LETTERS TO THE EDITOR

Debates will answer questions

Posted

To the editor:

On Feb. 5, Merrick Garland, the U.S. Attorney General, received Special Counsel Robert Hur’s report and conclusions following his interviews with President Biden about the classified documents found at Biden’s home in Delaware and other locations.

Hur concluded there was insufficient evidence to justify charging the president with criminal misconduct.

The House Oversight Committee, chaired by Kentucky Republican congressman James Comer, requested and received from the U.S. Justice Department the 250-page transcript of the two interviews, which extended over a five-hour period.

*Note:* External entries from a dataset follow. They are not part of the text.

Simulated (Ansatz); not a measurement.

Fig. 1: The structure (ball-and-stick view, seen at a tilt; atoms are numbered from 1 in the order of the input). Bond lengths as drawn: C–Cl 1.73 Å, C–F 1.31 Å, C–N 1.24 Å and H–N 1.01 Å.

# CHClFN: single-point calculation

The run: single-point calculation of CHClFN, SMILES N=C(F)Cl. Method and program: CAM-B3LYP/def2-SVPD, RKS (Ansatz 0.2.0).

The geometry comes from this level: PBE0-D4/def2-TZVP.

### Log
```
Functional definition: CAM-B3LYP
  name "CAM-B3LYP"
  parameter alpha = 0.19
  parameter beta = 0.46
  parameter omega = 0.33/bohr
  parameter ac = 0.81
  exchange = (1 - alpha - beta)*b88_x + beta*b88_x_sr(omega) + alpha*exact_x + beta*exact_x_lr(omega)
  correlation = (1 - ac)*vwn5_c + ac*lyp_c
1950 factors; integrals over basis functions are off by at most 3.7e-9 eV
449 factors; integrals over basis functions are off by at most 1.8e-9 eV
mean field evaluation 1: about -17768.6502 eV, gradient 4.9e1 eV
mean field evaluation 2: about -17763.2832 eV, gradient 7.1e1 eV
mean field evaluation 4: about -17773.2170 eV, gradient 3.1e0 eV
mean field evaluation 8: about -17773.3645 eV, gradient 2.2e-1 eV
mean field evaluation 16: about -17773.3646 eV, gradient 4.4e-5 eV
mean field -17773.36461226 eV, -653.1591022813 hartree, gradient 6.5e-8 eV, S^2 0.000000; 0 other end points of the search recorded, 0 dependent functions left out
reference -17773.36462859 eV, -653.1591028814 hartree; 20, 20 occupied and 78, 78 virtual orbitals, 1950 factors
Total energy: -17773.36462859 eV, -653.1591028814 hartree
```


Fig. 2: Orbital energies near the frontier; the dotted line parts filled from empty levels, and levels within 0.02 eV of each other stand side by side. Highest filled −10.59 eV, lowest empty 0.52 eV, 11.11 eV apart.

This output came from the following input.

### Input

On March 12, the House Judiciary Committee — chaired by Ohio Republican congressman Jim Jordan — held a public hearing in which members of the committee questioned Hur about the interviews and his conclusion. At no point during the hearing did Hur, armed with a copy of the transcript, state that it was incomplete or inaccurate in any way.

Nevertheless, in May, Congressman Comer — whose months-long efforts to come up with crimes and misdemeanors sufficient to impeach the president have come to naught — demanded that the Justice Department give the committee the audiotapes of the interview, ostensibly to confirm that the transcript did not leave anything out or was inaccurate.

Citing executive privilege, the White House has refused to comply with Comer’s request.

On May 16, the Republican members of the Oversight and Judiciary committees voted to hold Attorney General Garland in contempt of Congress for failing to hand over the audiotapes.

That same day, Congressman Comer sent out an email seeking donations from his constituents and others in which he claimed that Biden and his advisers were “terrified that I, James Comer, will release the recordings, forcing the media and the Democrats to answer for the dismal decline of Biden’s mental state.”

Obviously, since the transcript is complete, the only reason that Comer and his fellow Republicans want the audiotapes is to use edited parts of them in ads, in attempts to prove Biden’s diminishing mental competence.

Perhaps the first televised presidential debate between Biden and former president Trump, scheduled to take place on June 27, will reveal to some degree the mental competence of both candidates.